27 set People are still struggling with the role of Grammar in bilingual education…
It is amazing how difficult it is for us to let go of old habits, old beliefs, traditional ways of doing things. That is not different with teachers… although one might expect it to be.
Recent and not so recent studies about language acquisiton have pointed out the importance of acquiring a language in a more natural way. The claim is that language, for the majority of the people that learn it, has the purpose of being a vehicle of communication. We learn a language to be able to communicate with one another. We, or at the least those who are not going to be a linguist, are not interested in a learning a language as an ultimate goal in itself. We learn a language because it enables us to interact with a broader audience in a more effective way, to create bonds, to understand contexts in which different languages bring different interpretations, to connect.
In this scenario, grammar must be redefined. Over the decades the main disagreement between advocates of one or another method for learning a language was the importance of the teaching and learning of grammar. And the opinions were usually totally opposed from one another. Either grammar was the salvation or the disgrace when it came to learn a language. Today in the post method era this should not be an issue, but still is. Teachers struggle to understand the actual role of grammar when learning a language with the purpose of communication.

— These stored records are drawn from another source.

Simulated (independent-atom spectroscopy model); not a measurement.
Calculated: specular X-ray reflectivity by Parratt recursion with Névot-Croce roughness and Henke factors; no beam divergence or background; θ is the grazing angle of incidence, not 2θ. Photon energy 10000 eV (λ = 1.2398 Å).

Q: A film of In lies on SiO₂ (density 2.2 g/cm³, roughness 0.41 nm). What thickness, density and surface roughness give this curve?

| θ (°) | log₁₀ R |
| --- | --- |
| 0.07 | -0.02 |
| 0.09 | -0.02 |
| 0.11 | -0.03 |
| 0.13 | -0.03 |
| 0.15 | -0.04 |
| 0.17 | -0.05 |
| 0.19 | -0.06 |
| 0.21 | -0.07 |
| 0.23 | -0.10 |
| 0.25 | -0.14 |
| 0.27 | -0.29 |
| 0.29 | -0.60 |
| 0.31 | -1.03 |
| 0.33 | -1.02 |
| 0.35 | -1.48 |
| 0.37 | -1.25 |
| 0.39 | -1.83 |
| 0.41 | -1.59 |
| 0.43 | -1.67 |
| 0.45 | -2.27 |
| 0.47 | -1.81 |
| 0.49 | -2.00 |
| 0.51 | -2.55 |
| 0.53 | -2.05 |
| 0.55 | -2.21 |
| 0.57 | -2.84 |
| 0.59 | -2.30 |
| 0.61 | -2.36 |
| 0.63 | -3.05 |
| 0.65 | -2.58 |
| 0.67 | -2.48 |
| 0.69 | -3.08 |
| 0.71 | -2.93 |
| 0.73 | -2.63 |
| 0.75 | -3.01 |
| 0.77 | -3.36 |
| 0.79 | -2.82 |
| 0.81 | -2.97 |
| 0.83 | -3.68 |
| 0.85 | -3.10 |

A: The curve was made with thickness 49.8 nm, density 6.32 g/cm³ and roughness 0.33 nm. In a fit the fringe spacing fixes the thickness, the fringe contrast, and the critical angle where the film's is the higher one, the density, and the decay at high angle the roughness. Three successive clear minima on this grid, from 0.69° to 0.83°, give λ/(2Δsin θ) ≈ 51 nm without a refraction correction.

One thing must be clear, and must be the starting point for any discussion about grammar. Language comes before grammar. Grammar was invented as a way of describing how languages work, their patterns according to different contexts, and also as a way of trying to standardize the languages and maintain them the way they are – which is ultimately impossible, for languages are like living, ever changing organisms, that keep adapting to changes. So the role of grammar, within that perspective, is to describe the way languages work so we can understand them and use them more effectively. That is what we commonly call language awareness. Grammar, for those who are not going to be linguists, is only useful as a tool to improve communication. Regardless of the names of the structures what matters is to be able to identify the patterns of the language that are there, in different contexts, and use them accordingly. So being aware of those patterns must be an important goal on the way to bilingualism, and this development must clearly be an objective when it comes to teaching in a bilingual education environment.
It is not about praising or execrating grammar. It has its role, and it is not a secondary one. But forget about grammar boxes. Forget about memorizing the names of the structures or a table of verbs. That does not lead to bilingualism. Teach language awareness, teach your students to see the matrix of grammar across language. Grammar is alive, as languages are, and if the students are able to see grammar that way, then they will finally benefit from it.